Dominican Republic Mortgage for Foreigners: How Financing Actually Works
Yes, foreigners can get a mortgage in the Dominican Republic. Banks like Banco Popular, Scotiabank, and BanReservas offer home loans to foreign buyers with 30-50% down payments at 8-13% interest rates. Other options include developer financing for pre-construction properties, owner financing from sellers, and borrowing against home equity from US or Canadian properties.
That said, the DR real estate market works differently than what most Americans and Canadians are used to. Most property deals here are cash. Mortgage financing exists, but it is less common and the terms are less favorable than US rates. The process also has a few quirks worth knowing before you start. This guide covers every financing option for foreign buyers, what each one costs, and how to pick the right one for your situation.
Dominican Republic Mortgage Rates and Bank Loans for Foreign Buyers
Several Dominican banks lend to foreigners, including non-residents. The main players are Banco Popular, Scotiabank, BanReservas, Banco BHD, APAP, and Banco Lopez de Haro. Each has slightly different terms, but the general picture looks like this.
Interest rates run 8-10% for USD loans and 11-14% for loans in Dominican pesos (DOP), as of early 2026. These Dominican Republic mortgage rates are higher than US mortgage rates. That is a big reason why many buyers look at other options.
Down payments depend on your residency status. Non-residents need 30-50% down. If you have DR residency (even temporary), that drops to 20-30%. The gap is large enough that some buyers pursue residency just to get better loan terms.
Loan terms for foreigners are usually 10-15 years, shorter than the 30-year mortgages common in the US. Residents can get terms up to 25 years. Loan-to-value (LTV) ratios follow the same pattern: 50-70% for non-residents, up to 80-90% for residents.
Credit checks are more flexible than you might expect. Dominican banks accept foreign credit reports. You do not need a local credit history. Most banks want a minimum monthly income of $4,000-$8,000 USD and a debt-to-income ratio below 35-40%.
Approval timeline is 4-8 weeks from start to finish. The process includes a property appraisal, document checks, and legal review. Plan ahead if your purchase has a closing deadline.

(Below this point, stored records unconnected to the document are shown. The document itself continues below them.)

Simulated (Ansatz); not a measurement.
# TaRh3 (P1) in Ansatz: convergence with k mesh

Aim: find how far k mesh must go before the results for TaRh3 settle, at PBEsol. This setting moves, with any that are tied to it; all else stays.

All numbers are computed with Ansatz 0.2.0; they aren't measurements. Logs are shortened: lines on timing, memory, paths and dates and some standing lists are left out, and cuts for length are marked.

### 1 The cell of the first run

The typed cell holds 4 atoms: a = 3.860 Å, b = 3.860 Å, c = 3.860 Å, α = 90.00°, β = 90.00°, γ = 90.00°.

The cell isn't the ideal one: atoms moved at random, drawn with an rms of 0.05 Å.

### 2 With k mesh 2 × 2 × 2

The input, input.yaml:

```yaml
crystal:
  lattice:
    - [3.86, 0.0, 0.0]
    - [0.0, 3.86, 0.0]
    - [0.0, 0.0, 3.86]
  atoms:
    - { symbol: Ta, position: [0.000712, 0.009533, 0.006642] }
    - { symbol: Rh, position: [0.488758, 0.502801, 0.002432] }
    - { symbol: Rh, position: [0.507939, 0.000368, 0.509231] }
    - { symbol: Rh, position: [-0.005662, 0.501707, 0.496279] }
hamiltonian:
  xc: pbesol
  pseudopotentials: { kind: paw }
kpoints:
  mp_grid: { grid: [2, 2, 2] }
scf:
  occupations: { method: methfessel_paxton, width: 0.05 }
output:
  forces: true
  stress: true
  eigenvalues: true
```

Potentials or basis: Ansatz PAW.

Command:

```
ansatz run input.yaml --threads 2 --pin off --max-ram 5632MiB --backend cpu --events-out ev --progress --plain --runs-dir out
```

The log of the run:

USD vs. DOP loans: Most foreigners pick USD loans because they earn in dollars. A peso loan means your payment changes with the exchange rate. If the peso weakens against the dollar, your payments get cheaper. If it strengthens, they get more expensive. The Dominican peso has held fairly steady against the dollar in recent years. But even small shifts add up over a 10-15 year loan. For most foreign buyers earning in USD, the stability of a dollar loan beats the chance of currency gains.
Not every bank offers both options. Scotiabank and Banco Popular are the most common picks for USD loans to foreigners. If a bank only offers DOP loans, compare the total cost before committing. For broader context on the Dominican Republic economy and investment climate, our article covers the big picture.
How Residency Improves Your Mortgage Terms
The gap between resident and non-resident borrower terms is large enough to matter. Here is what changes with DR residency:
- Down payment drops from 30-50% to 20-25%
- LTV ratios increase from 50-70% to as much as 80-90%
- Interest rates decrease by roughly 0.5-1.5 percentage points
- Longer loan terms become available (up to 25 years vs. 10-15)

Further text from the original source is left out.